Let's say I have six balls, three green, two red, one blue. I want to take out two of them and count the permutations:
$$\frac{\frac{n!}{\prod(n_i!)}}{(n-k)!} = \frac{\frac{6!}{3!2!1!)}}{4!} = 10$$
Which is sadly wrong, because the answer is eight. But what is wrong about my function? I know that for k-permutations you need:
$$\frac{n!}{(n-k)!}$$
And for multiset permutation you need:
$$\frac{n!}{\prod(n_i!)}$$
Don't overthink this. There is no simple formula. Make a tree of outcomes:
First item (ball) can be any of three colors.
(a) If green, there are three choices for the second colored item.
(b) If red, there are three choices for the second colored item.
(c) If blue, there are (only) two choices for the second colored item.
So the total count of distinguishable outcomes (permutations, taking order into account) is $3+3+2=8$.

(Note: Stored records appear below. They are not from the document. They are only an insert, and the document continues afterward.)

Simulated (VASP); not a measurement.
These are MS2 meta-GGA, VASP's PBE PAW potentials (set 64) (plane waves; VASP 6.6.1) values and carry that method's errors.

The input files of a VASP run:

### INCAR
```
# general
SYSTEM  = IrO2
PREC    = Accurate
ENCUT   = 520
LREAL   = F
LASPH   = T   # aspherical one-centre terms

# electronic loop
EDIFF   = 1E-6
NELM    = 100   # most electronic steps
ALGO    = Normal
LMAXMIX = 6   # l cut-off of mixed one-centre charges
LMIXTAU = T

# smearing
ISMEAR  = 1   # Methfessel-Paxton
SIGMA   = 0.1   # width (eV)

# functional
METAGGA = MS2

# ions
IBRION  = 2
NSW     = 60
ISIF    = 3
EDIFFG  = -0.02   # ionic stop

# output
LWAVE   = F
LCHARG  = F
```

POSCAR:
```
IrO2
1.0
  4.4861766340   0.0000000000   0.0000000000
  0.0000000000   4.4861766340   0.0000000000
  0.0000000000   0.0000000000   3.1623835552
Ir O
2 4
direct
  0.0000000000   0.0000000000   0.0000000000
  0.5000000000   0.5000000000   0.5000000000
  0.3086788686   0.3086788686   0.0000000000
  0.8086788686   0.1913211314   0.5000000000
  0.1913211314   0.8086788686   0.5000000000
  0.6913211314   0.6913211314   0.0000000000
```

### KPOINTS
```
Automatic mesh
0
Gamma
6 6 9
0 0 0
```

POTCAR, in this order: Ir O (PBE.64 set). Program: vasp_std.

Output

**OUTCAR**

Without getting too deep into how much the form of a calculation "means" something, you can view the top of $\frac {n!}{(n-r)!}$ as saying "consider all possible arrangements" and the bottom as saying "but forget about arrangements of the last $n{-}r$ items".
In your attempted formula, which should calculate out to $\frac {60}{24}=2.5$, you effectively have too many arrangements of the last $4$ items you are "forgetting about", due to identical items where a switch is not a new arrangement. However the real calculation of arrangements for those last four is no easier (or somewhat harder) than directly evaluating for the first $2$, so this formula can't be used for most partial multiset calculations.
In fact you have $3$ choices for the first pick, and then a variable number of choices on the second pick - $3$ or $3$ or $2$, depending on the first pick. As you can see, those alternatives add to the expected answer.
You are mixing things.
We have simply -
Both Green + Both Red + Both of different Colours
1 + 1 + 6 = 8